HAVANA: Cuban President Miguel Diaz-Canel defended his country’s military preparedness exercises on Saturday as a deterrent against potential aggression from the United States.
US President Donald Trump this month warned that Cuba “is ready to fall” and told Havana to “make a deal” or pay a price similar to Venezuela, whose ousted leader Nicolas Maduro was taken to America by US forces in a January 3 bombing raid that killed dozens of people.
Venezuela was a key ally of Cuba and a critical supplier of oil and money, which Trump has vowed to cut off.
Diaz-Canel on Saturday supervised military exercises that included a tank unit from Cuba’s armed forces.
He was accompanied by Cuban General Alvaro Lopez Miera, who is the minister of the armed forces, and other high-ranking military officials.
“The best way to prevent aggression is for imperialism to have to calculate the price of attacking our country,” Diaz-Canel said in remarks broadcast on Cuban television.
“And that has a lot to do with our preparation for this type of military action... This takes on significant importance in the current circumstances,” he added.

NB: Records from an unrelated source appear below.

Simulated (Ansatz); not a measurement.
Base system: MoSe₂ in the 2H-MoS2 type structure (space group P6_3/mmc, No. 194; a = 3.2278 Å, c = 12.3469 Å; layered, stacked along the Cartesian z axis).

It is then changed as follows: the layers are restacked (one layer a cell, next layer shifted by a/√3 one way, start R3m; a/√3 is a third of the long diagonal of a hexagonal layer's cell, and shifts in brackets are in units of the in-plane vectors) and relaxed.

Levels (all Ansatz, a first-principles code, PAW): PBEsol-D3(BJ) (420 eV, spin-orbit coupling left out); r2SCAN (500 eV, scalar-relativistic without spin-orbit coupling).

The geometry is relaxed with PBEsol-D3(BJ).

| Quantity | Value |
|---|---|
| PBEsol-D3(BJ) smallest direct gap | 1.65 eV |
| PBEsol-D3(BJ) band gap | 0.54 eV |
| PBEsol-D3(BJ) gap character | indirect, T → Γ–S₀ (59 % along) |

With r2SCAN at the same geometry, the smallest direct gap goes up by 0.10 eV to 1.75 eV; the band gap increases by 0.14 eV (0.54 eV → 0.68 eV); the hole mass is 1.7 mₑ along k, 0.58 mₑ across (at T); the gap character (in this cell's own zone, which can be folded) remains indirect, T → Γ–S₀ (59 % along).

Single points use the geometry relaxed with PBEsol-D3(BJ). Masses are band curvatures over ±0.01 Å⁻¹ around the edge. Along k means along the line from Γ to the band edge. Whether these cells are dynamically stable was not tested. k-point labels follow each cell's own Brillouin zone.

Cuba’s National Defense Council, which is led by Diaz-Canel, recently met “with the objective of increasing and improving the level of preparedness and cohesion” among the country’s leadership, according to an official government statement.
The council met to “analyze and approve the plans and measures for transitioning to a State of War,” the statement added, without providing further details.
These military exercises are part of the country’s preparation “under the strategic concept of the War of the Entire People,” a term used by authorities for the mobilization of civilians in the event of armed conflict.